Vice President Kamala Harris painted her opponent, former President Donald Trump, as “unstable” and “obsessed with revenge” at a rally bookmarking the 2024 campaign season.
“This is someone who is unstable, obsessed with revenge, consumed with grievance, and out for unchecked power,” Harris said as she made her closing argument for the presidency on Tuesday night.
The White House was in silhouette at her back as she stood flanked by American flags against the darkness of night. Harris spoke at the Ellipse — the same site where Trump delivered a pivotal speech on January 6, 2021.
“We know who Donald Trump is,” she told the crowd. “He is the person who stood at this very spot nearly four years ago and sent an armed mob to the United States Capitol to overturn the will of the people in a free and fair election.”

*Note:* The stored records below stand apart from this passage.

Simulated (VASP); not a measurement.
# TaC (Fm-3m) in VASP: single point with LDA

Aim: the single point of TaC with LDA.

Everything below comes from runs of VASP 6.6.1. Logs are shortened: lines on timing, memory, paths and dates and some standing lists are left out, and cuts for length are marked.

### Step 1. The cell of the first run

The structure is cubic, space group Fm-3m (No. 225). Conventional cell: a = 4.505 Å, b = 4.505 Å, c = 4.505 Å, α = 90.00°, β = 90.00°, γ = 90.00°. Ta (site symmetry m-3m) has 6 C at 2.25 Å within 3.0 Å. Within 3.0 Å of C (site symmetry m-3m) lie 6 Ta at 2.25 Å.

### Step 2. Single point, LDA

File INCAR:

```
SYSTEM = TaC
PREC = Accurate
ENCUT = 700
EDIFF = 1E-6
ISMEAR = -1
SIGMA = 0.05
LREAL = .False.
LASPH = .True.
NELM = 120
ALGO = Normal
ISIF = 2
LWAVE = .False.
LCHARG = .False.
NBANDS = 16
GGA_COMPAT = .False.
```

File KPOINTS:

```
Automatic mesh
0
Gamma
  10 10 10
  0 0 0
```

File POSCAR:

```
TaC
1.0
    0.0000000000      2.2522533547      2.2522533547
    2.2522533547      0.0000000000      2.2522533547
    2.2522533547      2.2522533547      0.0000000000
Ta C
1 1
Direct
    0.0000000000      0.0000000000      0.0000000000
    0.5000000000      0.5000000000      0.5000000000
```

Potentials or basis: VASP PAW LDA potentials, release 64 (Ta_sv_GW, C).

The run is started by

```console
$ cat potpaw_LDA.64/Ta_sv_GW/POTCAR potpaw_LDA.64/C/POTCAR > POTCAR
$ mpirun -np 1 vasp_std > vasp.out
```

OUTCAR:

“That’s who Donald Trump is and that’s who is asking you to give him another four years in the Oval Office,” Harris said.
Hers was a carefully curated study in contrasts, political experts said: a Black and Asian woman standing in front of an exuberant and diverse crowd in a place that, just four years earlier, was the backdrop for a violent chapter in modern election history.
“This is bait,” Erin Perrine, a former communications director for Florida Governor Ron DeSantis’ super PAC said on CNN. The question, she added, is whether or not Trump takes it.
Again and again, Harris drilled down on what she called the behavior of a “petty tyrant,” and suggested turning the page in history.
“As Americans, we rise and fall together. America, for too long, we have been consumed with too much division, chaos and mutual distrust,” she said. “And it can be easy, then, to forget a simple truth: it doesn’t have to be this way.”
A crowd of more than 75,000 people poured onto The Ellipse and spilled out onto the National Mall to hear Harris’ speech.
With exactly one week left before Election Day, Harris and Trump are neck and neck in polling. She has a razor-thin lead over Trump, at 48.1 percent to Trump’s 46.7 percent, according to 538’s aggregation of some of the election season’s most statistically reliable polling.
The two candidates have crisscrossed swing states in the final push to solidify their bases and win over the slivers of voters who say they are still undecided.
In a nod to an issue she has struggled with on the trail that undecided voters have said they view as important, Harris sought to directly take on the issue of immigration.
“Politicians have got to stop treating immigration as an issue to scare up votes in an election, and instead treat it as the serious challenge that it is,” Harris said.
“I will work with Democrats and Republicans to sign into law the border security bill that Donald Trump killed.”
“We must acknowledge we are a nation of immigrants,” she added. “And I will work with Congress to pass immigration reform, including an earned path to citizenship for hardworking immigrants, like farmworkers and our laborers.”
She also signaled subtle appeals to Black men and white women, groups she also needs to gain more traction with to help her win the White House.
According to an NAACP poll conducted between Oct. 11-17 of 1,000 registered Black voters found that roughly one in five younger Black men said they support Trump. Black men typically vote Democrat, and she needs them to cast ballots for her in large numbers.
As she has in recent weeks on the trail in conversations with Black men, she highlighted the broader benefits of her plan to help “first-time home buyers” with their down payment” and “take on the companies that are jacking up rents and build millions of new homes.”
Harris also needs to continue to gain ground with white women and needs to peel statistically relevant support from Trump. For decades, including the 2016 and 2020 elections, white women have historically as a voting bloc have cast ballots for Republican presidential candidates with the exception of Lyndon B. Johnson and Bill Clinton.
Throughout the campaign cycle, Harris emerged as a staunch and vocal advocate for consistent reproductive access. According to the Pew Research Center, 64 percent of women express support for legal abortion
On Tuesday, Harris spoke to those concerns saying “I will fight to restore what Donald Trump and his hand-selected supreme court justices took away from the women of America.”